Explained: 5 Fun Physics Phenomena


– In my last video I showed you five fun physics
phenomena and asked you how they work. You responded with thousands of comments and some
video responses. Well here are my explanations. Let’s start with the cereal because it seems
the simplest but it turns out to be one of the most surprising. The simple explanation
goes like this. So, I showed you cereal is magnetic. I have ground up all of this cereal
into a very fine powder. Let us see what is in it. I’m going to take these strong magnets
and run them over the cereal powder and see if anything is attracted to them. Look how
the cereal actually sticks to the magnet. And it’s because there’s pieces of iron in
this cereal. They’ve been added because iron is something we need, it’s an essential nutrient
that we need to survive. In fact, this cereal has 60% of your recommended daily intake of
iron. But there’s more to it. I received a video response from Maarten Baert showing
non-magnetic objects like plastic and paper also apparently being attracted to a magnet.
So, how does this work? Well water is diamagnetic, which means in the presence of a magnetic
field it generates its own magnetic field in the opposite direction. This means the
water is very slightly repelled by the magnet and this causes a depression in the surface
of the water into which a floating object will slide. You can even see this depression
by looking at the reflections off the water. So cereal is attracted to a magnet due to
its iron content but when floating on the surface of water there is an additional effect,
the depression of the water’s surface due to its diamagnetism. I showed you that you
can find the center of mass of a cane or another stick-type object just by moving your fingers
in towards the middle from the outside. But how does this work, even when you start, in
say, an asymmetric position? Well, one finger is closer to the center of mass and therefore
it carries more of the weight of the cane, and so the friction force between your finger
and the cane is greater until the point where the other finger catches up at which point
this finger slides in and eventually they must meet in the middle. So this a way you
can find the center of mass of any cane or cane-like object. I showed you that if you
trt to flip your phone end over end, there is no way to do it without it also rotating
around the short axis as well. Why is that? The phone has three axes about which it can
rotate. There is the long axis, which has the maximum moment of inertia, meaning it
requires the most torque to accelerate it in that direction. Spinning about the short
axis has the least moment of inertia. Then there is the intermediate axis which has a
moment of inertia in between the other two. Now the intermediate axis theorem says that
if you try to flip any object along its intermediate axis it will not maintain simply that rotation,
it will also get rotations in any of the other directions. That is, if there is any slight
deviation from a perfect rotation. So why does this happen? Well, the mathematics is
kinda complicated but it’s similar to the mathematics of a rigid pendulum. So, if you’re
flipping the phone along its long axis or its short axis the phone acts a little bit
like this pendulum in that any perturbation will cause it simply to go back to where it
was before. But, if you’re flipping it along its intermediate axis it’s as though you’re
trying to balance the pendulum on its end, in which case it’s very unstable and any slight
perturbation may cause it to exponentially increase. So that is why you can’t just flip
your phone along its intermediate axis without it also spinning along one of the other axes.

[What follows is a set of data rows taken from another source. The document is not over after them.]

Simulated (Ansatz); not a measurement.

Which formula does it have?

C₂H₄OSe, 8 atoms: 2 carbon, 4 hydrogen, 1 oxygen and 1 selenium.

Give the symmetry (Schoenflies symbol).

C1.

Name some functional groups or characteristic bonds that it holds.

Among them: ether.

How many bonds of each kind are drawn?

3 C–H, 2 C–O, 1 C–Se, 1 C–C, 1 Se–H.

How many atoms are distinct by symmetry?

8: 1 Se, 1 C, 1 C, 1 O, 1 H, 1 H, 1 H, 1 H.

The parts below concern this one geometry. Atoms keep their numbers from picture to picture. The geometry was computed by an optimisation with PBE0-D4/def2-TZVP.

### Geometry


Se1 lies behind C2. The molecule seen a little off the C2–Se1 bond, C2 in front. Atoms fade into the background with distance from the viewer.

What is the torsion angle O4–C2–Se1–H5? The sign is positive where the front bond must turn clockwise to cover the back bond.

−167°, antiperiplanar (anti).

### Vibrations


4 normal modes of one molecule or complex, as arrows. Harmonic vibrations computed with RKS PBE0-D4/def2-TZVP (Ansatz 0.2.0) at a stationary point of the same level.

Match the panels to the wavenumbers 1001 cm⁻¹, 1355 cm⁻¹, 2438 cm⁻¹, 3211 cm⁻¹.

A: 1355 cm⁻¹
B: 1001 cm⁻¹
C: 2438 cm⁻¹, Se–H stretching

I showed you that an electrically charged object can deflect a stream of water. But
it is not due to the common explanation, the common reason which is given, which is that
water is a polar molecule. So what really is causing this water to be attracted towards
the cup? Well, it is charges, but it is ions, it is dissolved ions in the water. There will
be some OH ions, some H+ ions and there’ll also be some other impurity ions in the water.
So what happens when you hold this negatively charged cup up against the water’s stream
is it will repel the negative charges, the negative ions in the water, some of which
will go back up into the tap. And that means the water coming down will be slightly positively
charged. And once it breaks up into droplets those droplets have a positive charge that
they can’t get rid of, so now those positive droplets are attracted to the negatively charged
cup. And you can see those droplets swirling around the cup because they are so attracted
to it. So this is not actually a very good demonstration of the polar nature of water.
Even non-polar substances with some ions dissolved in them will deflect in exactly this way.
So this is actually showing us that water droplets are charged, they are charged by
induction, and it is not due to the polar nature of water that they are attracted to
electrically charged objects. Now you know. In the teabag rocket we showed that if you
light a teabag on fire from the top it will actually take off into the air. That happens
because as the teabag is burning all the air inside it heats up and so it expands so it
gets less dense and it’s pushed up by all the cooler air around it. You know, sometimes
people talk about how hot air rises. I mean, that is what hot air does, but only because
the cooler air around it is pushing it up. In essence it’s like a buoyant force because
the hot air is now less dense than the cooler air around it. So, when the teabag burns right
down to the bottom the remaining ash is so light that it gets swept up in that convection
current, and you get a teabag rocket. So do you agree with all of my explanations, and
did you get them right the first time? Let me know in the comments and thanks for watching.